The savings giant does not have a realistic plan in place and lacks the capability to deliver on its programme, according to the National Audit Office (NAO).
NS&I, which has more than 24 million customers and is backed by the Treasury, kickstarted a digital transformation programme in 2020.
It was hoping to reduce its running costs and modernise its IT systems as part of the plans.
The programme aims to replace its outsourcing arrangement with external supplier Atos, which it has had since 1999.
The arrangement covers most of its operations, including engagement with customers and processing payments.
NS&I said it expects the programme to end when the Atos contract expires in March 2028 – four years later than its original schedule of 2024, the NAO found in its report.
It is also set to go over budget with total costs expected to be £3 billion – up from the £1.7 billion estimated budget in 2020.
Gareth Davies, head of the NAO, said: “NS&I faced complex, long-term technology challenges and saw the ending of the contract with its external supplier as an opportunity to resolve these and transform its business.
“But it underestimated the scale of this challenge and overestimated its ability to deliver its digital transformation programme, which led to significant cost and time increases.”
The NAO said NS&I reset its programme in 2024 and has “made progress by identifying the key issues to address”.
“It must now develop a realistic integrated plan to deliver its new operating model and achieve intended benefits for the business, customers and the taxpayer,” Mr Davies concluded.
NS&I is backed by the Treasury, so money held with it has 100% security.
It raises funds for government by borrowing from individual savers, who invest in products such as premium bonds and ISAs.
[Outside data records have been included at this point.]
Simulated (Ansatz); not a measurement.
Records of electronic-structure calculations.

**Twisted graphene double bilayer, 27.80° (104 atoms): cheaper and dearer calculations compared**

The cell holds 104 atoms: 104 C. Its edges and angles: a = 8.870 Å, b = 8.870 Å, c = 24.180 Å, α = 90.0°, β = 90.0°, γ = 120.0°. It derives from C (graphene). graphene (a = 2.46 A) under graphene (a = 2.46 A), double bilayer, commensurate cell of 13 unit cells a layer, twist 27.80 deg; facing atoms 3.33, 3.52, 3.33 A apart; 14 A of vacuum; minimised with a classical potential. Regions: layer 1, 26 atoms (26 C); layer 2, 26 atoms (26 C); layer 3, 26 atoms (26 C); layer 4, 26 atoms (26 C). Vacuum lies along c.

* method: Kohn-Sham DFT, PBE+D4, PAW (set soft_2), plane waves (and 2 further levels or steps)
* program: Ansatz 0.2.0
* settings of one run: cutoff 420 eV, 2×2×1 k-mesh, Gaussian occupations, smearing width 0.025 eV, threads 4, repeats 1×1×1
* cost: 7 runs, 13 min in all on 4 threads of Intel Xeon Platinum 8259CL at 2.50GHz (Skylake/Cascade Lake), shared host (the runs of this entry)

A spokesman for NS&I said: “We welcome the NAO’s report and accept its recommendations.
“We are on track to raise £12 billion this year to help support public services across the UK, while maintaining our operational performance and customer satisfaction for 24 million customers.
“Our business transformation programme is key to continuing to deliver cost-effective finance for government, and the services customers want.”